It was a disaster waiting to happen. The drowning of 27 refugees who were attempting to reach the UK across the English Channel in a flimsy inflatable was avoidable unnecessary and predictable. The media prefers to describe them as migrants, not refugees seeking asylum and sanctuary.
The British and French governments place the blame on one another and both countries will accuse the gangs of people-smugglers as the direct cause of the tragedy. And we will watch both nations politicians shed crocodile tears as they prepare stringent plans that will most likely bring yet another calamity with their enforcement. We heard the sanctimonious fake sympathy in 2020, when a family of five Iraqi Kurds perished crossing the Channel with the body of their 15-month-old baby, Artin, washing up in Norway months later.
“To accuse only the smugglers is to hide the responsibility of the French and British authorities,” said l’Auberge des Migrants, an advocacy group that supports refugees and displaced people.
Describing the latest deaths as "truly heartbreaking", the British Red Cross called on the UK government to make it easier, not harder, to claim asylum in the UK.
Mike Adamson, the organisation's chief executive, said in a statement that "nobody puts their life at risk unless they are absolutely desperate and feel they have no other options".
Zoe Gardener from the Joint Council for the Welfare of Immigrants told the BBC that although the UK is a "compassionate country", it's also a rich, powerful and stable place that is "very able to offer protection to lots more refugees than we currently do".
Clare Moseley of the charity Care4Calais explained that the migrants lost their lives seeking a better future for themselves in the UK.
"Part of the worst thing for us is that every single one of those people who are refugees by definition has already suffered something horrific whether they've been through conflict, torture, persecution," she says. "The thought that somebody could escape from something really terrible, could go through hell, travel an immense journey of thousands of miles, to die at our border," she adds. "When they've come here seeking safety, they've come here seeking our help, the scale of the tragedy - that it's here that they die - is quite overwhelming."

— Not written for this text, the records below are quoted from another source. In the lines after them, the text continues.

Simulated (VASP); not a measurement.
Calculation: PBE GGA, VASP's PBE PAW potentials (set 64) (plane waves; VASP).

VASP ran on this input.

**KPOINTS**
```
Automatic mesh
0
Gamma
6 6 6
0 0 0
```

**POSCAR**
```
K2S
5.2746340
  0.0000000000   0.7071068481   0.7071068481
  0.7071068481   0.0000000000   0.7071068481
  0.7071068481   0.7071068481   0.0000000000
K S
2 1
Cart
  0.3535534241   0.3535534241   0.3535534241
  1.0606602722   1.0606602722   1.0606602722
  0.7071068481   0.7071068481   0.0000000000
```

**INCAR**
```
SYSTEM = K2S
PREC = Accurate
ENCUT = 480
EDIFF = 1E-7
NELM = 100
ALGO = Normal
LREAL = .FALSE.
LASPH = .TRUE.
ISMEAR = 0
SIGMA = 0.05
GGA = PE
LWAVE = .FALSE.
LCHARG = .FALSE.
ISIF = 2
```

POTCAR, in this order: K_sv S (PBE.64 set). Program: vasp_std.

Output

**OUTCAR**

Enver Solomon, the chief executive of the Refugee Council, said: “How many tragedies like this must we see before the government fundamentally changes its approach by committing to an ambitious expansion of safe routes for those men, women and children in desperate need of protection? Every day, people are forced to flee their homes through no fault of their own. Now is the time to end the cruel and ineffective tactic of seeking to punish or push away those who try and find safety in our country.”
Tom Davies, Amnesty International UK’s refugee and migrant rights campaign manager, asked: “How many more times must we see people lose their life trying to reach safety in the UK because of the woeful lack of safe means to do so?"
Beth Gardiner-Smith, CEO of Safe Passage International, said: The tragic truth is that these deaths could – and should - have been prevented. No one should have to risk their life to reach safety. Every day, men, women and children are having to make extraordinary efforts to reach safety, sanctuary and loved ones here in the UK because there is no other way. To prevent a repeat of this tragedy, refugees urgently need safe routes to reach their loved ones, find refuge and have the chance to rebuild their lives." She continued, "More and more people are risking the freezing, frightening journey across the Channel in small, unstable boats since the Government closed safe routes to the UK last year. Choosing to play politics with people’s lives, the Government has failed to prevent people risking the crossing and this is the result. The Government must act now to save lives by opening safe routes to the UK, and scrap their unworkable plans in the Nationality and Borders Bill which will only make the situation worse."
Pierre Roques, coordinator of the Auberge des Migrants NGO in Calais, said the Channel risked becoming as deadly for refugees as the Mediterranean which has seen a much heavier toll over the last years of migrants crossing, AFP reports.“People are dying in the Channel, which is becoming a cemetery. And as England is right opposite, people will continue to cross.”